Rating:
# tile
pwn, 2 solves, 916 points
An old IoT device. [attachment](https://github.com/mephi42/ctf/tree/master/2021.07.03_0CTF_TCTF_2021_Quals/tile/tile_90b9c4bf6faed82517df394f8be3e9d7.tar.gz)
`http://111.186.59.27:28088`
## TL;DR / links
* [TILE-Gx](https://en.wikipedia.org/wiki/TILE-Gx) ELF binary implementing a
HTTP server.
* [ISA reference](
https://nanopdf.com/download/tile-gx-instruction-set-architecture_pdf).
* Build [QEMU](https://git.qemu.org/?p=qemu.git) v5 (TILE-Gx is removed in v6)
with `--target-list=tilegx-linux-user`, play with the binary.
* Build [afl++](https://github.com/AFLplusplus/AFLplusplus) with [this patch](
https://github.com/mephi42/ctf/tree/master/2021.07.03_0CTF_TCTF_2021_Quals/tile/0001-tilegx.patch), find crashes in the basic authentication handling.

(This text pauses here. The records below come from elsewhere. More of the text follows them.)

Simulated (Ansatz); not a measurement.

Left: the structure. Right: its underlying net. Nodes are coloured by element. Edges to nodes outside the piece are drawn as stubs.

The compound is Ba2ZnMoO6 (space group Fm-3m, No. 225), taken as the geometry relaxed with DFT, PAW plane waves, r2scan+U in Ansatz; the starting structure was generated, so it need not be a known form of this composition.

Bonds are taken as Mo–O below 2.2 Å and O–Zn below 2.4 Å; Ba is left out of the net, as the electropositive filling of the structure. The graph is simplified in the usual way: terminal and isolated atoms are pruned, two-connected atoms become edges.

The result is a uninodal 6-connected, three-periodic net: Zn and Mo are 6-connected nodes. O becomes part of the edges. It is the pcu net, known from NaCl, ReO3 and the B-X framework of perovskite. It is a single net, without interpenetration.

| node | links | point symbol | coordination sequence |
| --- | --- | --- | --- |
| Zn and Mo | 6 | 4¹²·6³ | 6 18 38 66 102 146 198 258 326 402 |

* QEMU GDB stub is broken, use tracing with [`-singlestep -d in_asm,cpu
-strace`](https://github.com/mephi42/ctf/tree/master/2021.07.03_0CTF_TCTF_2021_Quals/tile/ctf.xinetd.patch) instead.
* Build [binutils](https://sourceware.org/git/gitweb.cgi?p=binutils-gdb.git)
with `--target=tilegx-linux-gnu`, decompile objdump output [by hand](
httpd.dcmp) - the code appears to be built with `-O0`, so it's simple, but
tedious.
* Understand the crashes: username and password are essentially `strcpy()`ed
into `alloca(32)`ed buffers.
* Check mitigations: no ASLR (binary, heap and stack are all at known
locations), no NX (heap is executable), stack canary present.
* Use the username overflow to overwrite the password pointer with the address
of the return address, bypassing the canary.
* Overwrite the return address with the shellcode address (on heap).
* Realize that the remote server may have slightly different stack addresses
(due to argv, envp, and especially auxv) and brute force the delta.
* [Exploit](https://github.com/mephi42/ctf/tree/master/2021.07.03_0CTF_TCTF_2021_Quals/tile/v02-pwnit.py).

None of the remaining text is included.